Sociology and economics 

An Urbanized Planet

Architecture’s globalization has spread its bittersweet fruits around the world, as shown in the series edited over the last four years by the Fundación BBVA.

Luis Fernández-Galiano 
13/01/2013


Motionless architectures move a lot. Nothing seems as static as buildings, firmly rooted in a place in the world, and yet nothing moves as swiftly as the people and the ideas that shape them. From the megalithic cultures all the way to the contemporary world, passing through the efficient reiteration of Roman works, the fertile traffic of medieval builders or the oceanic dissemination of classical language, architecture has always gone beyond its local condition to spread its influence all around. The globalization of architecture is not at all a recent phenomenon, even though we have seen how this process has sped up over the last decades, increasing the geographic range of large architectural offices, which have colonized the five continents with icons designed in very different time zones.

In contrast, a large percentage of the population lives in spontaneous dwellings, built with skill rather than resources, and with no other guide than the aesthetics of scarcity and the ethics of need. But these two distinctive features also give these informal settlements a global dimension, using as they do local materials and elementary geometries to establish patterns that are common to Latin American favelas, African bidonvilles or Asian shanty towns. After all, what we have in common is more important than what sets us apart, and this increasingly urbanized planet faces constructive and architectural challenges in which generic demands prevail over specific requirements. The informal city is also global, and the cross fertilization of its experiences benefits from the mobility of architects or aid workers, true pollinating agents of a variety of processes.

Both the large emblematic commissions and the most silent urban regenerations engage in a cultural and technical conversation that transcends frontiers, and these scattered dialogues spark ideas that transform territories and landscapes, changing the cities that frame our collective life and penetrating even the more secluded domestic realm. These new intellectual and emotional maps blend global trends with local realities, and the unavoidable and fertile tension between both of them is the most efficient midwife of the best projects.
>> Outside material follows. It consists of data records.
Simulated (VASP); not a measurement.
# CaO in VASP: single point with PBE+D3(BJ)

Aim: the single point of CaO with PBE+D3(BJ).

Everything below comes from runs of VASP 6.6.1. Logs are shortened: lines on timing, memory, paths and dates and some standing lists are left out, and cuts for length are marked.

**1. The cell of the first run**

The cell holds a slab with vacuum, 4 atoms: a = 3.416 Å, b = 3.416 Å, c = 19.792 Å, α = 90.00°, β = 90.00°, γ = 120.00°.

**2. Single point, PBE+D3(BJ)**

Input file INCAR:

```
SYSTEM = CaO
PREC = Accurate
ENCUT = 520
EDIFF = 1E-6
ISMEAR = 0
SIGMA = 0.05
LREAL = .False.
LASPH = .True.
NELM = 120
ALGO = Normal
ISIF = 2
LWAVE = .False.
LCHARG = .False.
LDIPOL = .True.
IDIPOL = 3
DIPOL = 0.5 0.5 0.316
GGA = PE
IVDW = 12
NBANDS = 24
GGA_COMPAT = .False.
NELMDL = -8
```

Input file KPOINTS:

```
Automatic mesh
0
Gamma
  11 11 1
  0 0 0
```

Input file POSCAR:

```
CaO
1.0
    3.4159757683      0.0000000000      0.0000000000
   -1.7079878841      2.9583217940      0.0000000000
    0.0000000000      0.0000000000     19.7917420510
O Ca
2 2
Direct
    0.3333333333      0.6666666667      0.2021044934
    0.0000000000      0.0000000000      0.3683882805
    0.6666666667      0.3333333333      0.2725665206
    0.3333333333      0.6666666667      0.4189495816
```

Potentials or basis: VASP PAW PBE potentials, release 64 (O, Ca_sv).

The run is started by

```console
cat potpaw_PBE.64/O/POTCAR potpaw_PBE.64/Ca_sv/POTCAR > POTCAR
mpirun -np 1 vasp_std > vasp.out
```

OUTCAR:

If movies often remind us that, aside from the ever-present Hollywood, there is also a Bollywood in India and a Nollywood in Nigeria which have established themselves as hugely successful industries, in the field of architecture we must also stress that this discipline goes beyond iconic buildings, signature works or even structures built by qualified professionals. There is indeed a vast ocean of architectures without architects that go from vernacular and traditional contexts to informal or spontaneous developments, and in all these areas there is a very powerful material, functional and climatic logic that is able to stimulate and provide example for many emblematic works and not a few authors of reference.

2012 saw the completion of the four-volume Atlas. Architectures of the 21st Century, which develops the original book of 2007. 

The architectures of the planet gathered in the volumes of the Atlas edited by the Fundación BBVA aim to offer a portrait of our times, but also to reflect the debates and conflicts of the field, which now faces a world in mutation with outdated tools and attitudes, subjected as they are to the accelerated obsolescence provoked by the dizzying speed of technical and social change. The concluding chapter of the last volume is devoted to architecture in Spain and Portugal, which in only a few years have experienced the ecstasy of international recognition and the agony of a seemingly endless economic crisis that has torn the professional network and driven talent outside the perimeter of our pentagonal peninsula: it is a painful aspect of globalization, but perhaps also a stimulus to begin thinking in a different way.

Spain exports architects rather than architectures, and those works that almost twenty years ago were described in this same magazine as examples of social-opulence have proven to be greenhouse plants, exquisite in their protected atmosphere, but less prepared to survive the storm when the economic weather becomes harsh. The media prestige and the popularity earned during the years of prosperity have been insufficient to spur a process of internationalization that also demands entrepreneurial strength and solid institutions. As in so many other spheres of life in Spain, we architects must learn to give more for less to reinforce our capacity to provide services, and must place a special emphasis on the common, because the only way to strengthen our community ties is by giving priority to everything we share. The country has gone from blaze to bailout, and in this transit from boom to bust its immobile architectures have reacted by setting themselves in motion: moving outwards with the drain of professionals and falling inwards with the collapse of offices. But the wide and foreign world documented through the words and images of the Atlas waits at the threshold.